I had a realization that there is a single base where my stories emerge from and that also applies to you. That resource is as simple as our memories. We have many forms of memories. The childhood ones that offer comfort to us as days that we took silly risks and our innocence. There are also the memorable events such as graduation, marriage birth or, sadly, a death. Memories can also be people that we hold on to dearly. We also keep those sentimental physical memories that I call artifacts like a photograph, ring, letters…etc. Just one look at an artifact and it showers you with many thoughts. These are just samples of our personal bank of stories; however, we sometimes don’t really pay attention to what is going on in the present and what should have been a memory is lost. It is about going through life with your eyes open and grasping at what the world provides. Keep the thoughts as nuggets and attach a story to it so that you can file it away for the future. Those nuggets are what I call trigger points. You don’t have to remember or recall the stories every day but rather hold on to those trigger points so that your story is attached to it. It is no different than having your mind work like a camera and capture an image.
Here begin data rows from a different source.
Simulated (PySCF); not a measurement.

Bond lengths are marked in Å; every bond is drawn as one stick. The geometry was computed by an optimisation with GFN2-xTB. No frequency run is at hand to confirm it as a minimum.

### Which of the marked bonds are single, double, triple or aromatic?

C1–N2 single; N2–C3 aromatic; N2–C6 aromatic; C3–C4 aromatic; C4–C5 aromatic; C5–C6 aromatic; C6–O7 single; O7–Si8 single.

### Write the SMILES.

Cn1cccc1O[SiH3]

Let me provide an example. When I was 16, I was in England – August 1978 and I still recall the top three hits were: Commodores – Three Times a Lady; Boney M – Brown Girl in the Ring and Boney M – Rivers of Babylon. I kept these as my triggers because by these simple thoughts, it opens up a wider memory of my trip and the things we did and the people we met. Any time I hear any of those songs, I get nostalgic. We would sit on the stone wall in England, listen to the tunes and talk, laugh and create some great memories with cousins and friends. The songs help me to remember the finer details because the memories are imbedded in the trigger.

Another example that is very vivid was getting off the plane in Fiji (my first trip there) when I was 18. As soon as they opened the doors to the plane, I was hit by the heat and a distinct smell that I never experienced – sugar cane. It was a beautiful smell at 3:00am that I can still sense as I close my eyes and it opened up an entire trip where I have vivid memories of sitting and listening to the rustling palm trees while the overhead fan was whirling, going to town to watch a movie or discovering a secluded beach that we called our own by the MOTWS- Men of the World Society.

Take the time to appreciate what is around you, the people who are in your circle, the items you hold from an experience. These will serve you well when it comes time to convert them into stories. These triggers become your zip-drive to unlock memories. It would be rather difficult to try and hold all those stories in your mind but the triggers are what recall your memory. It is easy to say but how do you make the memories into trigger points? Reflection. Rather than going through life on the go, take a bit of time each day to appreciate what happened and as you encounter situations, things or people, attach a single meaning to the experience. This starts stockpiling your memories. Experience it, think about it, capture it and keep it…that is a solid process. Before you know it, you will have a databank of memories like I do and that is worth writing about. Be sure to take the virtual lens cap off before you capture your internal memories.